(1.) The question for decision is whether the purchase by plaintiff of the office of Paricharaka is valid. From the finding as to the duties of Paricharaka it is clear, that it is a religious office. It also appears that plaintiff is not connected with the family that held the office.
(2.) In Rajah Varmah Vallia v. Ravi Varmah Kunhi Kutti (1876) I.L.R. 1 Mad. 285 at page 252, the Judicial Committee expressed their opinion that a custom which allowed the sale of a trusteeship for the pecuniary advantage of the trustee would be bad in law. The trusteeship referred to in that case was the Uraima of a Malabar temple. In a prior portion of the judgment we find the following: "The first question is whether independently of custom persons holding such a trust are capable of transferring it at their own will. No authority has been laid before their Lordships for this proposition; principle and reason seem to be strongly opposed to such a power and particularly to such an exercise of it as has taken place in this case."

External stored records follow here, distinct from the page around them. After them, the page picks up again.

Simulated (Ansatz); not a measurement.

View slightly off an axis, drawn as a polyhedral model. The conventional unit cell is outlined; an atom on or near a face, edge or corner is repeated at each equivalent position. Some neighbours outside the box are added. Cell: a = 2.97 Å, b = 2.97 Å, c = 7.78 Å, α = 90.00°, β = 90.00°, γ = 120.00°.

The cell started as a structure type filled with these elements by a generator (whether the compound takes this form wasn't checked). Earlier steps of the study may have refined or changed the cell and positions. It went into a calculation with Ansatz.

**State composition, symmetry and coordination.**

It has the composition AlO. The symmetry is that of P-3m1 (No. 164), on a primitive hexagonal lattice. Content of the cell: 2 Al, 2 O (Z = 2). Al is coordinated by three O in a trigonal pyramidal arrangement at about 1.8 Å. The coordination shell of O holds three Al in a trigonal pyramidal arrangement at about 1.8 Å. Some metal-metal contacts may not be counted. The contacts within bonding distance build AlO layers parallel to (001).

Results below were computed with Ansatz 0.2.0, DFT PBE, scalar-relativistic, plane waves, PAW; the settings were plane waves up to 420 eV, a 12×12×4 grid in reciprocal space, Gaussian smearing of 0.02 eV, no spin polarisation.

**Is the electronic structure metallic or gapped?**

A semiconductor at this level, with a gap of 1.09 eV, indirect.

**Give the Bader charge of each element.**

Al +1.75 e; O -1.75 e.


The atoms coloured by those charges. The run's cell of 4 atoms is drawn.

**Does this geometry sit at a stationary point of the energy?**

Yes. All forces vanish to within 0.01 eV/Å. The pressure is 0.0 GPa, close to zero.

(3.) In Kuppa v. Dnraswami (1882) I.L.R. 6 Mad. 76, it was held, following the dictum of the Privy. Council in the above case that alienation of religious trusts and offices is generally illegal, although it might be valid in exceptional circumstances such as when the transfer was to the next heir to the office. This principle was followed in Annaswami Pillai v. Ramakrishna Mudaliar (1900) I.L.R. 24 Mad. 219 and in Lakshmanaswami Naidu v. Ranrgamma (1902) I.L.R. 26 Mad. 31, it was held that the sale of a religious office was opposed to public policy, and a similar view was taken in Sundarambal Ammal v. Yogavana Gurakkal (1914) I.L.R. 38 Mad. 850 We have not been referred to any authority directly to the contrary although a custom recognising the validity of a transfer to those who by birth or marriage are entitled to hold the office was held to be reasonable in Mahamaya Debi v. Haridas Haldar (1914) I.L.R. 12 Cal. 455 and in Mancharam v. Pranshankar (1882) I.L.R. 6 Bom. 298, a transfer to one next in the line of succession was also held to be valid. These exceptional cases need not be considered now for the transfer in the present case was made for consideration to a stranger. In accordance with the dictum in Rajah Varma Vallia v. Ravi Varma Kunhi Kutti (1876) I.L.R. 1 Mad. 235. (P.C.) which has been followed by all the subsequent decisions of this Court we hold that the alienation sued on was invalid and dismiss this Second Appeal with costs.